Wiki‎ > ‎OpenCCG‎ > ‎

OpenCCG Gui

Tutorial for the CCG GUI

This is a first tutorial which walks you, step by step, through the process of writing a very small English grammar using OpenCCG. The grammar we're going to write is the 'tinytiny' English grammar, originally written by Ben Wing. As Ben says, this is a truly minimal grammar for CCG. If you haven't gone through the WebCCG tutorial, it might be helpful to do that first, to get a feel for grammar writing. BUT be aware that the format used for specifying grammars in WebCCG is not the same as the format for the CCG GUI.

The instructions below assume you're working on a UTCL lab machine.

Other CCG pages on this wiki: main and grammars

Here is the complete tinytiny grammar.

The advanced topics page contains important information for writing your own grammars.

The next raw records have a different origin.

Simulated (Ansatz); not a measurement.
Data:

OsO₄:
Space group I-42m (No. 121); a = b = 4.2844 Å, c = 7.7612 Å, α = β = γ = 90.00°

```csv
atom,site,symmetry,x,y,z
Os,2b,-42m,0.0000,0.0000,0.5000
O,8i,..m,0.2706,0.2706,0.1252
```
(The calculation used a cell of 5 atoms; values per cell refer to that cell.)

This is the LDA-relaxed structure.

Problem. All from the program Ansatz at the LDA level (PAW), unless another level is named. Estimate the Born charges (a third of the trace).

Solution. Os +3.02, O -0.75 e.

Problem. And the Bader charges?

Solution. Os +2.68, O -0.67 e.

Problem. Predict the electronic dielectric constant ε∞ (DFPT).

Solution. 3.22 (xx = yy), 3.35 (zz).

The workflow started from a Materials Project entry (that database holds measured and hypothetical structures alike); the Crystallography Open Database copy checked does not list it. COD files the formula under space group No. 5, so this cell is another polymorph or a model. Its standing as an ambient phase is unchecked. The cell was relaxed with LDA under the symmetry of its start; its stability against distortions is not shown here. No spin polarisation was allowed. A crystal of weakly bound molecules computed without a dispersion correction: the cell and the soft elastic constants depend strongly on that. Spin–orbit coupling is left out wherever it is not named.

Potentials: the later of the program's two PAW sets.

First steps : nuts & bolts

First, let's get some terminology straight. OpenCCG is a comprehensive system for writing, editing, and running grammars in the Combinatory Categorial Grammar (CCG) framework. The bulk of this tutorial is about using the editing component of OpenCCG the CCG GUI.

Second, open up two terminals, one for running the CCG editor and one for testing the grammar using ''tccg''. Please ask if you need help with this!

Running OpenCCG

The software is installed on the lab machines. To be able to run the OpenCCG command line tools, do the following if you are on the UTCL lab computers:

$ source /usr/local/bin/ccg-setup

Alternatively, if you are on your home computer or another system and have OpenCCG installed in ''/usr/local/openccg'', the following will add the tools to your path:

$ export JAVA_HOME=/usr/local/java
$ export OPENCCG_HOME=/usr/local/openccg
$ export PATH=$OPENCCG_HOME/bin:$PATH

If you installed OpenCCG somewhere else, change the path of the first line as appropriate. Also, set JAVA_HOME to where Java is installed on your system.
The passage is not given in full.